The Imperative of Change

Some years ago, my grandma was in her fourties and my grandfather used to smoke heavily, dark cigarettes. 

They worked in agriculture, growing their own vegetables and wheat fields, and lived in a detached simple house in a village with an unpaved floor made of compacted soil. 

My grandfather used to throw away on the floor, inside the house, the rests of the cigarettes he had smoked. 

At that time, smoking was perceived as a sign of adulthood in men in Spain.  It was something some young boys envied to do.  

Later it became a sign of feminism and women independence and, some women, my mother among them, picked up that habit too.  

Time passed and both my grandfather and mother quitted smoking.  They did so to enjoy a better health state. 

Can you imagine nowadays coming home after a long day at work, smoking, and throwing the rests of your cigarettes on your home floor?

To me, it is hard to imaging this. Perception evolves with time. Some habits too.  

And yet, every day, many of us take cars that literally smoke millions of gallons of gasoline and diesel.  Some to go to work.  Some others to go shopping.  Sometimes even to grab the newspaper at the kiosk around the corner. 

Every day, many of us take often a flight to travel: On vacation.  For meetings.  To conferences. For the pleasure of traveling by plane.  Sending out in the air trillions of gallons of polluted air, as in an unconscious performance of a collective machine-aided smoking ensemble. 

Today I read in the newspapers the following: a return trip by flight from London to New York emits per person enough CO2 to melt 3 square meters of artic ice.  Hard to believe, isn’t it?  

Being a scientist, I checked it myself and I found the original Science article here and calculated the amount of CO2 here.  It is quite accurate. 

My grandfather was told to quit smoking to improve his health state.  He chose to do so and enjoy a high quality life, enjoy more family time and in a better healthy state.  He lived a healthy and vibrant life until he turned 86 in this lifetime.  

Change is an imperative part of Life.  Life is about evolutionary change, and where there is no change, there is no growth and therefore life diminishes.

Change, evolution and Life come all as a consequence of a never-ending process of increasing consciousness, of becoming more aware of the consequences and correlations between what we do, our behaviors, and what we experience.

What is a behavior that you see yourself doing once and again and it is not serving you?

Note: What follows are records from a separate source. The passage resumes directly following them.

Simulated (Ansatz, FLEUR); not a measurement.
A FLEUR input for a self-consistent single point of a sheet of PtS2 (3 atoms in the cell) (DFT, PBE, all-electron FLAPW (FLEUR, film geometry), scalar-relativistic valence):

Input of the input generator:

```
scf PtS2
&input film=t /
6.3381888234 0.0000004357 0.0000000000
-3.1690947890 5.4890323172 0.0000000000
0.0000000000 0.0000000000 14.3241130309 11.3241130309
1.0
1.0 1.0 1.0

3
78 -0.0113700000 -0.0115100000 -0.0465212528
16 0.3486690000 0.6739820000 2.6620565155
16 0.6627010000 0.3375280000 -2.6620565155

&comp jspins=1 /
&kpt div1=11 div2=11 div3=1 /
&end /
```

What is your way of “throwing rests of cigarettes on your home floor” that you are willing to change?

What are you going to do about it?

Nature photo created by freepik

This is my first day riding bike to move around my hometown. 

It is a small step, I know, and I am more conscious than yesterday to keeping my house floor – our house floor – clean.  As the song Imagine says, I dream some day you will join us and make our Earth a healthier planet, for all of us.